Also arriving in a festive 75cl bottle was Arthurstown King's Bay Coffee IPA. It's a foamy beast, an unattractive murky amber colour underneath. There has been no skimping on the coffee (provided by Waterford roastery Coffee House Lane) here: it smells of raw coffee husk, slightly dry and papery, with no sign of any hops. The flavour is a lot less scary, even if it's not much closer to an IPA. The coffee isn't roasty the way it comes across in darker styles, but fruity and floral, with sumptuous maraschino cherry, rosewater and milk chocolate. The hops almost escaped my notice, but there's a bitter green bite riding the coffee's coattails into the finish. It's a really brave and interesting recipe, a little gimmicky perhaps, but very well put together, making good use of all the ingredients.

The next two beers are draught specials I just kept missing when they were first doing the rounds of the usual venues. I was delighted to catch both unexpectedly in recent weeks.

Trouble Brewing's Rum & Raisins is a dubbel. Though bang in the middle of the accepted ABV range at 7.5%, Alfie Byrne's was still happy to throw it into a pint glass. Maybe it was an illusion caused by the look of the thing, but it didn't seem heavy like a dubbel usually is, going easy on the caramel and banana, deriving a spicy gunpowder note from (I'm guessing) black malt, rather than the Belgian yeast. It's light, drinkable, but rather plain fare even for an ordinary dubbel, let alone one with additional flavourings.
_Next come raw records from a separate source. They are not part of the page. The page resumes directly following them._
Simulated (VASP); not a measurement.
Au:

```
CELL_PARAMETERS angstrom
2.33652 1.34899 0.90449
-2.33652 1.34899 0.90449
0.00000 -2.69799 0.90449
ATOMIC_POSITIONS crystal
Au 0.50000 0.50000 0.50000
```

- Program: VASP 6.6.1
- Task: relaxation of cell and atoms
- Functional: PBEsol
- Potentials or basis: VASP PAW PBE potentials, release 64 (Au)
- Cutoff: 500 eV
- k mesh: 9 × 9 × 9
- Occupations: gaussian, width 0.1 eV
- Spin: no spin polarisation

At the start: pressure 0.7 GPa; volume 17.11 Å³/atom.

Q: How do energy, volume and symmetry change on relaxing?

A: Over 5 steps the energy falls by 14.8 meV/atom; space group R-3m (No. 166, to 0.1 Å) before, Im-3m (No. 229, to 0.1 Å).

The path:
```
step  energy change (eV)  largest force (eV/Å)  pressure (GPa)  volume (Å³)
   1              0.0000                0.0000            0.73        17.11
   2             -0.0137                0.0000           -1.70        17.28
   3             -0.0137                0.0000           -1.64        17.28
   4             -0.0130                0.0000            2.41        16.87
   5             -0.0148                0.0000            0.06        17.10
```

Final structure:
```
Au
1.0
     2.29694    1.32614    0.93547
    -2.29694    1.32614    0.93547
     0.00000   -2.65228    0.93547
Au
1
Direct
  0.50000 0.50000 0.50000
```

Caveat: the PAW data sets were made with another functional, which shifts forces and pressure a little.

Also going for a Belgian theme, but missing the mark, I think, was O Brother with The Puppetmaster. It's described as a Belgian pale ale, is 5.8% ABV and was on cask in The Black Sheep as part of their tap takeover there last Thursday. It was poured beautifully cool and perfectly clear: a bright golden hue. Despite the strength the texture is light without being thin. The flavour, meanwhile, is an absolute riot of flowers and spices, presenting jasmine, juniper, incense and cedar. A herbal undercurrent gives almost an impression of vermouth. I'm guessing some alchemical combination of the yeast and hops caused this, but it's amazing and distinctive, if a little severe, and not like anything Belgian I can think of. Thankfully a dry chalk mineral finish bookends it neatly and prevents the madness from taking over completely. This was a reminder, if one be needed, that cask beer is not all smooth malty blandness. Look out for the punch in this one.

Lastly, Sullivan's Barley Wine is the second of the style from the Kilkenny brewer, produced on its pilot kit with the help of Stuart Clarke of Ireland's perennial culture bible Hot Press. The brewery's PR folk kindly sent me a bottle. Though a mere 7% ABV it's pretty dense looking, a stoutish black with a creamy head. The effect is largely dispelled by an aroma of ripe black grapes: Málaga wine or Pedro Ximinez sherry, though there's a lacing of toasted grains there too. It tastes quite savoury, to begin, the fruit taking a while to assert itself on the palate. The fortified wine effect continues and increases in intensity, turning to tawny port and even reminding me of some Spanish dark brandies I've tried. To say it's warming is an understatement, so I guess that's mission accomplished. It's not overwrought, however, and the alcohol heat is at an acceptable level: a benefit of that modest ABV I'm sure. I drank mine fairly cold and was just beginning to experience some extra complexities -- liquorice, dark chocolate, eucalyptus -- when I finished the glass. If, like me, you only have one bottle, take your time with it.

I'm told by those in the know that 2018 won't be quite as full-on as 2017 was, with regard to Irish new release beers. If so, I look forward to spending some quality time away from this keyboard.

19 January 2018

Bosch!

Emerging from the Christmas shut-in period, the first bit of exploring we did was to Delft. It's almost a suburb of The Hague, served by the same tram system. And it was mostly still closed for the holidays. We had a quick lunch in the Belgian beer café Belvédère where, looking for something simple and easy-going, I went for Het Anker's Maneblusser blonde ale. It's pretty damn basic, earning a pass in its Belgian beer exams with a gently spicy aroma and light peach, plus a sprinkle of white pepper for flavour. There's not much to say about it beyond that, though it did meet my requirements at the time.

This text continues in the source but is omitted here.